That is why provisions that enable electronic fiscal systems and the deployment of technology matter. They are the bridge between “tax laws” and “tax revenue.”
Digitisation also enables fairness. When compliance is automated, enforcement can be consistent; when enforcement is consistent, citizens are more willing to comply. This is how you build tax morale: not through fear, but through predictability.
7. Harmonisation strengthens federalism; it does not weaken it
There is a misconception that simplifying the tax system somehow “takes away” from subnational governments. The opposite is often true.
Multiplicity does not strengthen states and local governments; it weakens them by making compliance chaotic and by pushing taxpayers into informality. A harmonised system clarifies jurisdiction, reduces conflict between agencies, and allows each tier of government to focus on a smaller set of productive taxes that it can administer well.
Effective federalism is not defined by how many separate collectors can harass the same citizen. It is defined by clear responsibilities, transparent revenue sharing, and accountable delivery of services.
When the system is coherent, states can improve their own internal revenue, businesses can plan, and citizens can see the link between what they pay and what they receive.
8. Implementation is a “delivery stage”: fix drafting issues without halting reform
Recent public debate has included allegations of discrepancies between versions of the law—an issue that should be treated with seriousness and resolved with transparency. But even if technical corrections are required, the remedy is not suspension; it is urgent clarification.
Legislators and the executive can cooperate on a clean technical amendment process: identify disputed clauses, publish side‑by‑side comparisons, confirm legislative intent, and correct errors. This is normal in major reforms worldwide.
I propose a simple governance mechanism: an “Amendment Ledger” published quarterly during the first year of implementation. Each entry should state: the stakeholder concern, the objective evidence (data or implementation experience), the proposed wording, and the expected impact. This process turns protest into policy and makes improvement measurable.

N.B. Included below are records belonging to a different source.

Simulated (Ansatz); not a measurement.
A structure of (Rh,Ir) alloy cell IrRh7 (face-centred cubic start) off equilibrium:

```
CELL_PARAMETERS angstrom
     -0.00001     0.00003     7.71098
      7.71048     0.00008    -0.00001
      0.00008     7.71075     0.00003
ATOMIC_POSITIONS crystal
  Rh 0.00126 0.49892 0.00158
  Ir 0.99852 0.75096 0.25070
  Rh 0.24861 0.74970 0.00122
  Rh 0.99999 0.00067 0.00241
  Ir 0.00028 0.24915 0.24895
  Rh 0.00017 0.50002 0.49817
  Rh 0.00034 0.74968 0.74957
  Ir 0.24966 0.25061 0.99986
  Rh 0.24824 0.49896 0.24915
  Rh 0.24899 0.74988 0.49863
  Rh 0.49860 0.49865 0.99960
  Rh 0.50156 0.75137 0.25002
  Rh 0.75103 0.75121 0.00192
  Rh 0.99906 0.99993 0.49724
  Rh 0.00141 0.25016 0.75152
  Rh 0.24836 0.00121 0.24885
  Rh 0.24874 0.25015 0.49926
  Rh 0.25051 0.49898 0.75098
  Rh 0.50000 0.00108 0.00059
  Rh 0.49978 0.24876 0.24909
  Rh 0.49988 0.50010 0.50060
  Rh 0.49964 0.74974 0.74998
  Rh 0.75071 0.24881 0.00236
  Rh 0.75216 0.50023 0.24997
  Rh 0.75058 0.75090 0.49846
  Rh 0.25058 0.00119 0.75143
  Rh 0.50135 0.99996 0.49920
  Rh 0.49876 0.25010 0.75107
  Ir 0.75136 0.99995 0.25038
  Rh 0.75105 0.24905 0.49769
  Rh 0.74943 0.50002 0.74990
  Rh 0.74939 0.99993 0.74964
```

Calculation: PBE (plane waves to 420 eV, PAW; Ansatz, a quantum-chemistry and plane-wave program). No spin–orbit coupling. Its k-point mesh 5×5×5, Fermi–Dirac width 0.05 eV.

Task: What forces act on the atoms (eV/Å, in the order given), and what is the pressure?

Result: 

Enforce the law, then improve the law. That is how a serious republic behaves.
9. A civic request: read the Act before condemning it
Nigerians have every right to criticise public policy. But criticism should begin with the text.
Read the Tax Act 2025. Read the Tax Administration Act. Read the institutional reforms. Then ask hard questions. Demand better drafting where needed. Demand transparency in implementation. Demand a stronger taxpayer‑rights framework.
But do not ask for a suspension simply because our information ecosystem rewards outrage over understanding.
Tax reform will not solve every problem. But without it, we will keep performing the same national ritual: oil revenue disappointment, emergency borrowing, budget compression, and the slow erosion of public services. That ritual is not destiny. It is a choice.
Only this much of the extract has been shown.